Under the government of St. Hugues, grown old and gray, Cluny had reached the summit of worldly power, and of moral influence; with him, her best days passed. On the 29th April, 1109, the priests, loudly lamenting, were gathered round the body of their dead saint. Clothed in his sacerdotal robes, he lay, for three days, in the church, and a great crowd of lords and ladies, of bourgeois, woodsmen, labourers from field and vineyard, women and children, came to kiss his feet, and lift his raiment to their lips. On the day before, Bernard de Varennes heard Saint Denis the Areopagite announce to him, in a vision, that, if he wished to see again, for the last time, his friend and abbot, Hugues of Cluny, he must haste to the dying man. Bernard obeyed the summons, but, on his arrival, fell sick and remained three days in a lethargy. When he came to himself, he said to the monks around him, "Unhappy man that I am. I had come to salute my abbot, and he is dead before the grace is granted me. But what I might not see with the eyes of the body, I saw with the eyes of the spirit. I saw the dwellers in Heaven descend among men, and the Mother of God, brighter than the morning star, standing in the midst of the monks around the death-bed of Seigneur Hugues. At the moment of the passing of his soul, spirits, armed with arrows, flew to seize upon it, but the Mother of Mercy, raising her hand, struck them with terror, and put them to flight, as the wind scatters the autumn leaves. Martin, the pearl of priests, Benedict the sun of abbots, at the head of the heavenly cohorts, bore the soul of Hugues into a fair and fertile vineyard, that there it might rest awhile. Hugues, perceiving me in this place, addressed me thus: 'Eat, dear friend, these bunches of white grapes, eat and rest with me awhile; not for long am I here. When my feet are freed from the swelling and the dust of a long earthly pilgrimage, I shall pass into the home that God hath prepared for me throughout eternity. Recommend to Pons, my successor, to treasure humility and innocence, to forget his own needs for those of others, and to follow my example of monastic rule.'"

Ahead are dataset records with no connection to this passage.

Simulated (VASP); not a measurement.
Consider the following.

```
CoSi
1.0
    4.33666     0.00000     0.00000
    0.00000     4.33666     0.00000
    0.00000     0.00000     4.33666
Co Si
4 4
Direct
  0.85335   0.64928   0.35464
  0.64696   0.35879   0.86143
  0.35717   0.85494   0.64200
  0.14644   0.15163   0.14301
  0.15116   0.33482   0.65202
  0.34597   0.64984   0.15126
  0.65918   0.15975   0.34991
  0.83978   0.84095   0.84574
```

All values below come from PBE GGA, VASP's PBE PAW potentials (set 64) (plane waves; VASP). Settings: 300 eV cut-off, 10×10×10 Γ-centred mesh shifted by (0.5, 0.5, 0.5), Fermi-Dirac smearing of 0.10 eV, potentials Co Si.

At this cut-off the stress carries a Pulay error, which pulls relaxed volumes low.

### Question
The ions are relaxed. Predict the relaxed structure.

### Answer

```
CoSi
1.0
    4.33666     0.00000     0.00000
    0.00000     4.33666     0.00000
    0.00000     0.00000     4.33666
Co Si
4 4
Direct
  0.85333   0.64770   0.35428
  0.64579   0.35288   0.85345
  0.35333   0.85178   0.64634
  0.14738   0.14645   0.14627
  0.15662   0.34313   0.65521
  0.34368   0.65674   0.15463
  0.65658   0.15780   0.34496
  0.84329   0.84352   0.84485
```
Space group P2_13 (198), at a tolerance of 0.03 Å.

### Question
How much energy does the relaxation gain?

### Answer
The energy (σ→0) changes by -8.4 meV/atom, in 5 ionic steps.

Pons did not follow Hugues' example of monastic rule. When his vanity, weakness, and love of pomp had alienated a portion of his following, he resigned his abbacy and retired. His successor, Hugues II. held office only a few months, when the task of presiding over the destinies of Cluny passed to Pierre le Vénérable, the last of the great abbots, a name that already links us in memory with him whose destiny it was, by a return to simplicity, as a source of strength, to rival, and, for a time, to exceed the power of Cluny. I speak of St. Bernard, the champion of the Cistercian order. We shall meet him again at Citeaux and elsewhere.

It is probable that St. Hugues himself, by acquiring such great wealth for the abbey, prepared its ultimate downfall. Be that as it may, though the rhyming Burgundian proverb,

"En tous pays ou le vent vente L'Abbaye le Cluny a rente,"

may not have been coined until a later century, it is certain that Cluny was fast acquiring wealth, and succumbing to a luxury utterly alien to the Spirit of Him Whose benediction was upon the poor and the humble. It was natural that the order, following the fashion of the age, should wish to house worthily the many priceless relics brought back by pious, though too credulous, crusaders from the Holy Land, and the members of the Clunisian school of art soon learned to vie with one another in fashioning châsses for the miraculous rod with which Moses brought forth water in the desert, or for the stone from Mount Sinai on which he kneeled when he received from God the table of the law, or for the alabaster vase from which Mary Magdalen anointed the Saviour's Feet.[88]

As the treasures grew in number, the skill of the artificers, and their passion for exercising it increased simultaneously, until, at last, the story of the treasures of Cluny, in the monastic inventories, is like a tale from the "Thousand and one Nights," told in gold and jewels. When there were no more relics to work for, the monks turned to what was next to hand, and soon, from the crosses, from the pastoral baton, from the candelabra of gold and silver, of crystal and ivory, from the draped altars, from the pontifical mitres, even, diamonds and rubies flashed, opals sparkled with their changing rays, while, sometimes, a softly-shining pearl dropped from the Abbot's sandal, as he stepped into the blaze of light in which the great altar was bathed.

Not less gorgeous were the sacerdotal robes, woven always of the most precious stuffs, and in the choicest colours, and worked, on body and sleeves, with an infinite number of designs, lions and griffons, kings and dragons, angels, eagles, leopards and serpents, crosses, arms, lilies, and roses. All the rich and varied symbolism of the times shone out from the robes of Cluny. Nor were the altars, statues, and tombs less gorgeous. The magnificent châsse of St. Hugues was of precious wood, entirely covered with silver, the reliefs representing, in gold, the mysteries of the Life and Death of the Saviour. The pictures and altar pieces were similarly treated. One of the statues of Mary was of gold; she held in her hand a silver candle adorned with great pearls; she was crowned with a golden crown; precious stones flashed upon her brow. The Infant Christ was playing with a golden rattle, and wore, upon His Baby head, a golden crown enriched with rubies and emeralds.

To such a Cluny there could only be one end. Her days, as a spiritual force, were spent. Henceforth, to the religious world, she was to be no more than a splendid memory; yet the soul of goodness that ever lives and moves in things seemingly evil, had reserved wonderful uses for the work that deft hands, otherwise idle, were still fashioning in the cloisters of Cluny. Her lions, her lilies, her crosses in wrought gold, her symbols in chased silver and in precious stones, had already awakened the spirit of emulation in a thousand brooding minds. Who shall tell the debt that Gothic art owes, that we, its inheritors, shall ever owe to the decadence of the mother abbey.